Upson County is no different. Sheriff Dan Kilgore said while he has his doubts as to the need of the equipment, the county is in the process of acquiring it.

“The next phase of 911 is the ability to receive text messages. The law says that is what the requirement will be, and we’re certainly going to comply with it,” said Kilgore. “It remains to be seen (if it will help). I don’t how many people will actually text a message in to us. But we’re in the process of shopping for equipment, and I anticipate that to be done by the end of the summer. Once we get to that point, we’ll be able to comply with that requirement.”
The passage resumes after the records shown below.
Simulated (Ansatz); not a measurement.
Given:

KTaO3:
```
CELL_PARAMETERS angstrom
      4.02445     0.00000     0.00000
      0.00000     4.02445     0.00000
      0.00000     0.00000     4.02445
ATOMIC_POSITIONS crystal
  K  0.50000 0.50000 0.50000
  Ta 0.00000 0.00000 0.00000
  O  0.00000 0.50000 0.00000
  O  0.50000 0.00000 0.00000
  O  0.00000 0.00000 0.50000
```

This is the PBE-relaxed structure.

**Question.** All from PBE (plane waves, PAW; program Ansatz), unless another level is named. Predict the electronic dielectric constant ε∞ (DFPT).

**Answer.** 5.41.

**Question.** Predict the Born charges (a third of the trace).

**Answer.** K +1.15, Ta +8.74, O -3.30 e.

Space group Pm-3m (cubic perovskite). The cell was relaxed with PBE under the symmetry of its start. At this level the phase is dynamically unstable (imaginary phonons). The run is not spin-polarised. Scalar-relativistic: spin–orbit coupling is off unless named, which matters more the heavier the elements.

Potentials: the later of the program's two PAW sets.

The Thomaston Times did a poll on Facebook, asking readers their opinions on the need to be able to text to 911. Responses were 3 to 1 in favor of the service, with April Bunn summing up the majority opinion:

“Yes, when thinking about a possible kidnapping victim that needs to contact authorities, texting may help them contact them without giving away what they are doing. I can think of other examples as well, but this gives the idea.”

Although he has not had the opportunity to see how the new systems will fully operate, Carl McKinney, E-911 Director for Upson County, thinks the new equipment could be beneficial. However, he feels the federal government mandating each E-911 center change to the “next generation” technology is placing a burden on some communities when it comes to funding the equipment.

“I really don’t have a problem with it,” said McKinney, “but I do think it’s hard on the smaller counties because that equipment is not cheap. Most of them now are up above $300,000 (in cost) and some are $400,000. We have already received bids (for the new equipment) and are planning to go to some of the closest E-911 centers that have the equipment so we can see how it works.”

Upson County Commission Chairman Rusty Blackston agreed with McKinney that being made to purchase the new equipment does put a financial strain on the county. He noted the Board of Commissioners is still trying to figure out where the funding will come from exactly.

“We have got to figure out how exactly it will be funded,” said Blackston. “Right now the 911 account probably does not have enough money in it to buy the parts and the equipment. The funding may have to come out of the general fund or we could possibly borrow the money through the Office Building Authority. However, the last thing I want to do is raise taxes to pay for it, that’s for sure.”